Insurgent outfits like United Liberation Front of Asom (Ulfa). All Tripura Tiger Force (ATTF) and the National Socialist Council of Nagaland (NSCN-IM) have found sanctuaries as well as conductive climate to launch business ventures in Bangladesh.
In what represents an audacious diversion from their stock in trade of terror and narco trafficking and gun running, these groups have established businesses in collaboration with senior figures in Dhaka's political establishment. The ULFA brass has moved into hotel business and garment industry. Hotel Surma International (Tajmahal Road Dhaka), Hotel Mohammadia (Mirpur Road, Dhaka), Hotel Padma International (Banaani, Dhaka), Hotel Keya International (Jinda Bazar, Sylhet), Hotel Yamuna (Sylhet), Hotel Vasundhra (Chittagong) and Hotel Rajking (Pahartali, Chittagong) have one thing in common: they all owned by Ulfa.
At a time when global sensitivity has led to efforts to choke off funds to terror groups, after 9/11. Ulta has been comfortably running business establishments like Usha International (Dhaka), Anirban Garments Ltd (Pahartai, Chittagong) and Karachi Garment Industry (Chittagong). Some Ulfa-run business establishments in Chittagong and Cox's Bazar are personal properties of top ULFA leaders Paresh Baruah and Arvind Rajkhova, who have also acquired a couple of tea gardens.
A list of all such business establishments was scheduled to be handed over to the Bangladesh authorities on Wednesday by a delegation headed by India's home secretary Dhirendra Singh.
India was aware of the growing business interests of Ulfa all along but had kept quiet. However, stung by Dhaka's charge about its role in the recent attack on the Awami League rally, New Delhi has decided to confront the Bangladesh authorities with 'impeccable evidence" about the patronage that Ulfa and other insurgent groups have received in the neighbouring country.
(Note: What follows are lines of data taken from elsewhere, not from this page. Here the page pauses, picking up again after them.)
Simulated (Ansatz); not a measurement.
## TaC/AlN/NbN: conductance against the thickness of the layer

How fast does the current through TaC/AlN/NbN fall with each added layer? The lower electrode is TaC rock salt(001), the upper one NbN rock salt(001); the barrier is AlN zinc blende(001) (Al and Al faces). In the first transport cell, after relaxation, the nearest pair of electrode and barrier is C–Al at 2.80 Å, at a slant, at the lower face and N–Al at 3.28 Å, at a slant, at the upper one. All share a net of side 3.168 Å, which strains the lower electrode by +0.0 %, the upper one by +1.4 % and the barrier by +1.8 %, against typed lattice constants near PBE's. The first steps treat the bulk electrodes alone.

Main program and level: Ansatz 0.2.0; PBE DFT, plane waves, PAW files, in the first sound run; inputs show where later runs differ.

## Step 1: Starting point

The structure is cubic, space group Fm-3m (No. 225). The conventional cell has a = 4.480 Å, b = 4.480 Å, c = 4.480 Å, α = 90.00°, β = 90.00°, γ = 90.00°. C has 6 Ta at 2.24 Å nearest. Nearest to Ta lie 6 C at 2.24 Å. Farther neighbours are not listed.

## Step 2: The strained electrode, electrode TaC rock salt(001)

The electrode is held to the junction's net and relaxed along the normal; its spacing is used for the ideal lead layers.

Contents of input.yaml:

India's case is that a thriving business network would not have been possible without the support of the authorities. Sources pointed without that the strings of local administration were in the hands of Prime Minister Khaleda Zia's son Tariq Zia and her brother Salahuddin Qader Chaudhary.
Top intelligence sources said that the name of Tariq Zia had also figured during the inquiry into the Chittagong arms haul of May 2, 2004. However, the matter was hushed up, and till date no details of the investigation, on the interception of two armsladen trawlers which off-loaded a huge consignment of arms at Chittagong port, have come out.
When contacted, a spokesman in the Bangladesh High Commission, Anwarul Haq, denied this. "This is far from truth,' he said, adding that the Chittagong case investigation was still going on and about a dozen people had been charged. The arms haul had to be carried in 10 trucks. The US authorities as well as Indian authorities have been pressing the Bangladesh government to reveal the outcome of the inquiry, but to no avail. The ruling Bangladesh National Party has no compunction in allowing anti-India insurgent groups to function from the Bangla soil, because it considers New Delhi to be favourably disposed towards its chief adversary , the Awami League. That its coalition partner, Jamaat-e-Islami, is avowedly anti-India has only worked to the benefit of the insurgents .
Indeed. For the current ruling establishment
in Dhaka, support to the Indian insurgents serves, apart from harrying
India, another purpose as well. In exchange for the support to these
groups, their patrons have been extracting huge amounts to enrich
themselves as well as to finance the organizational needs.